On February 25, 1957, Mr. Kaufman closed out Home Federal Savings and Loan Association account No. 3439, which had a then balance of $1,598.42, and with said sum a new account, No. 4366, in the same depository, was opened in the names of Earl and Viola Kaufman. At this time, both Mr. and Mrs. Kaufman signed a membership application, providing, in part:

“ . . . for the issuance of evidence of membership in the approved form in the joint names of the undersigned as joint tenants with the right of survivorship and not as tenants in common. ...”

A pass book to this account, which was, until the latter part of 1959, kept available to both, was then issued in the names of and entitled:

*4 “Earl & Viola Kaufman as Joint Tenants With the Right of Survivorship and Not as Tenants in Common.”

This account, thereafter, with one withdrawal of $930, increased to $2,800.34.
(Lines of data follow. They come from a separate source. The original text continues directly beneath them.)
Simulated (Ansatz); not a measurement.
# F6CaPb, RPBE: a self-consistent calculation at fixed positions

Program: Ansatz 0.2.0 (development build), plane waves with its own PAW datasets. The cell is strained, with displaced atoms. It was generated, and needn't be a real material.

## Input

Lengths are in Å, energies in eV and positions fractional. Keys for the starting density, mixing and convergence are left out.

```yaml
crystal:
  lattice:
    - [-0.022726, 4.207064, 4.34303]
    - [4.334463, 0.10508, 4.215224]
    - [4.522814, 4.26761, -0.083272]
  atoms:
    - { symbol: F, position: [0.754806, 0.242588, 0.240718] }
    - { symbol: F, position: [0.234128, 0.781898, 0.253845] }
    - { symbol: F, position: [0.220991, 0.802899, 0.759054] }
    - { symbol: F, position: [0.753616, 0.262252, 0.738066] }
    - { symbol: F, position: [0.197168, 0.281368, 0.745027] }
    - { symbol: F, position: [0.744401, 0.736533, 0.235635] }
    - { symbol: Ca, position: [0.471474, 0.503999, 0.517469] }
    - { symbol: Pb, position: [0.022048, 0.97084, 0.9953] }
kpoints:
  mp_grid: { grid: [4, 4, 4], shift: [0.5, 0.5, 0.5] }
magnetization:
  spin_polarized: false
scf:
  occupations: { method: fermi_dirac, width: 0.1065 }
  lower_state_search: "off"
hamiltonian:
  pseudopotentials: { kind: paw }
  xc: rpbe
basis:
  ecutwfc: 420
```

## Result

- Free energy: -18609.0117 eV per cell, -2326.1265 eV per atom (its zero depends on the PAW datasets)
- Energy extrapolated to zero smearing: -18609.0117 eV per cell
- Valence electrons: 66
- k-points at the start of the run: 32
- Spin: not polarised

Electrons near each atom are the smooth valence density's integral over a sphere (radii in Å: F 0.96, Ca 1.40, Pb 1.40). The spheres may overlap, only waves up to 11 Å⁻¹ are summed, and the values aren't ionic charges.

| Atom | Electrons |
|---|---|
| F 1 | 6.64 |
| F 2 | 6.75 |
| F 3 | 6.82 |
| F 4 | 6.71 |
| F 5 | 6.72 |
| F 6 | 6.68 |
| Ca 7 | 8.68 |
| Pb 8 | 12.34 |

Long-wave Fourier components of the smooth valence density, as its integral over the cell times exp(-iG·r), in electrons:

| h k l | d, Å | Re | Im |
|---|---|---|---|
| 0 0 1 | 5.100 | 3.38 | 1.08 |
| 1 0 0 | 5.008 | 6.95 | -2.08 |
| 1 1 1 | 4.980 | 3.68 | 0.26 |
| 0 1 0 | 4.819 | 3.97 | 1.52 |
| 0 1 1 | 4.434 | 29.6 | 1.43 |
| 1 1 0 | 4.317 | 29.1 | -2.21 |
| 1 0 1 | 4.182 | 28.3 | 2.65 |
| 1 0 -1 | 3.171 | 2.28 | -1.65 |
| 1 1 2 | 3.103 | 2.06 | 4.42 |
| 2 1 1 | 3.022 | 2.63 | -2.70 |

On July 3, 1959, the sum of $2,000 was withdrawn from this account and deposited with additional party defendant credit union, in account No. 787, Mr. and Mrs. Kaufman then signing a membership card, reading as follows:

“Joint Share Account Agreement
“The Yakima Fireman’s City Employees Credit Union is hereby authorized to recognize any of the signatures subscribed hereto in the payment of funds or the transaction of any business for this account. The joint owners of this account hereby agree with each other and with said Credit Union that all sums now paid in on shares or heretofore or hereafter paid in on shares by any or all of said joint owners to their credit as such joint owners with all accumulations thereon are and shall be owned by them jointly with right of survivorship and be subject to the withdrawal or receipt of any of them and payment to any of them or the survivor or survivors shall be valid and discharge said Credit Union from any liability for such payment. Said joint owners do further agree that any amounts added to this account by reason of any Life Insurance shall be paid to the surviving joint tenant or joint tenants who are hereby designated as the beneficiary or beneficiaries of such insurance.
“Any or all of said joint owners may pledge all or any part of the shares in this account as collateral security to a loan or loans.
“The right or authority of the Credit Union under this agreement shall not be changed or terminated by said owners, or any of them except by written notice to said Credit Union which shall not affect transactions theretofore made.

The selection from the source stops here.